It was the eve of India’s seventy-fifth year of independence. And all over the streets of Kolkata, I could see a little revolution was on its way – born, of course, out of what else but love stories. Battered, worn out, fuelled by Durga and Kali – the warrior mother goddesses they worshipped – the poor women in this city were taking up jobs involving physical stress, jobs stereotypically associated with men. Women were driving cycle-rickshaws. More and more. Something I had never seen before.

Women were turning into street vendors, selling phuchkas and other street food. Women were now all kinds of street vendors. Pushing carts of vegetables, odd household goods and even conducting repair of old electronics goods. Women were now cobblers . . . and stories (of finding a way out of domestic violence without shirking their responsibilities) like Suprabha’s were all cookie-cutter. Even off the streets, I saw for the first time ever a female salesperson selling heavyduty electronics, like air conditioners and washing machines, helping even in the heavy lifting of these appliances. I had only seen men do this in India.

On the streets at least, many of the women vendors are victims of domestic violence who are empowering and liberating themselves. As India celebrated seventy-five years of independence that year, I could not think of a better celebration than this quiet, unsung revolution in gender dynamics, this feminism, this freedom. But it wasn’t just about the jobs they were doing. It was also about the support they were giving to each other.

My father’s maid Tumpa, who had introduced me to Suprabha (and kept asking me why I didn’t have boyfriends), is a trained Odissi dancer. Tumpa had been wooed by her husband with yellow flowers and a meal at a restaurant in the well-known Acropolis Mall, where he worked as a senior waiter. The same man has turned heavily violent today. If you look closely at Tumpa’s face, you can see the scars from stitches she needed to get done after he hit her. She works as a maid and has a three-year-old who suffers from thalassemia and needs constant blood transfusions.

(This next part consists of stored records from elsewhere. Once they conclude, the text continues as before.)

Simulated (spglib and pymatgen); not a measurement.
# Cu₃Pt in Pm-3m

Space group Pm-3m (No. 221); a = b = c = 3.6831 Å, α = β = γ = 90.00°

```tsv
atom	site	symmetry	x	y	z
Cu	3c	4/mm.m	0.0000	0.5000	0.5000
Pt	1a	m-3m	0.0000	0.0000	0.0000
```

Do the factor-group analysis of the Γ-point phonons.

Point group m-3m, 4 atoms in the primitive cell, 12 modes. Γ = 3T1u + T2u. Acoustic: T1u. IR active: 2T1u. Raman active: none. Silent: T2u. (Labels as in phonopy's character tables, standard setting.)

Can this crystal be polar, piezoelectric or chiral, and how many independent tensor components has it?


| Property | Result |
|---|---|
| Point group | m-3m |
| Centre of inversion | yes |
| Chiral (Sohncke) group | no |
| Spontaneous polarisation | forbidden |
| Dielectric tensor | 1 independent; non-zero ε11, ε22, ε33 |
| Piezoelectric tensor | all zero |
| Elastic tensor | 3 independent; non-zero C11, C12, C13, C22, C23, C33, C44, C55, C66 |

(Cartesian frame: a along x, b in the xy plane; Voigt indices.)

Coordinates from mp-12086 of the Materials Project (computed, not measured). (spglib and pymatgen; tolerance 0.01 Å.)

Fortunately, her in-laws threw their own son out of the house to take care of her and her child. They even helped her file an FIR against him and file for a divorce too so they could organise her marriage to a good man who would deserve her as and when she felt ready for it. They tried to keep her safe by keeping him away from her. But he kept coming back. Tumpa kept saying she would leave him as we had offered her our place to stay in. I had helped her open a bank account too. But I was informed by the security guard of our building that she was meeting her ex who was there with his ex, which she confirmed to me. You see, romance trumped violence. The mother-in-law of another maid, Chanda, also kicked out her violent son, fed up with his violence towards her daughter-in-law. The mother-in-law and Chanda live together in peace, leading a comfortable life from their collective monthly income of about 25,000, ensuring that Chanda’s twelve-year-old child has a good education.

Where in the world do mothers kick out their own sons to support the bahu? This kind of open support to the daughter-in-law, of choosing her over a violent, abusive son, their own blood, is perhaps what makes Bengal so unique. It is frankly unimaginable in many of the northern states, where the son is worshipped as a god, no matter what he does. I was married into a Punjabi family, and being familiar with the patriarchy of the north, I couldn’t even imagine such a thing happening there. Nor in America, with its nuclear families.

In spite of the violence against women in Bengal, there is a respect here for women so commonplace that it takes a foreigner to notice how precious it is. The gentle sing-song versions of Ma (and Didi) I am constantly addressed as in this land of Kali worshippers gave me a freedom I had never known before – to be seen as a woman without roles and labels for the very first time in my life.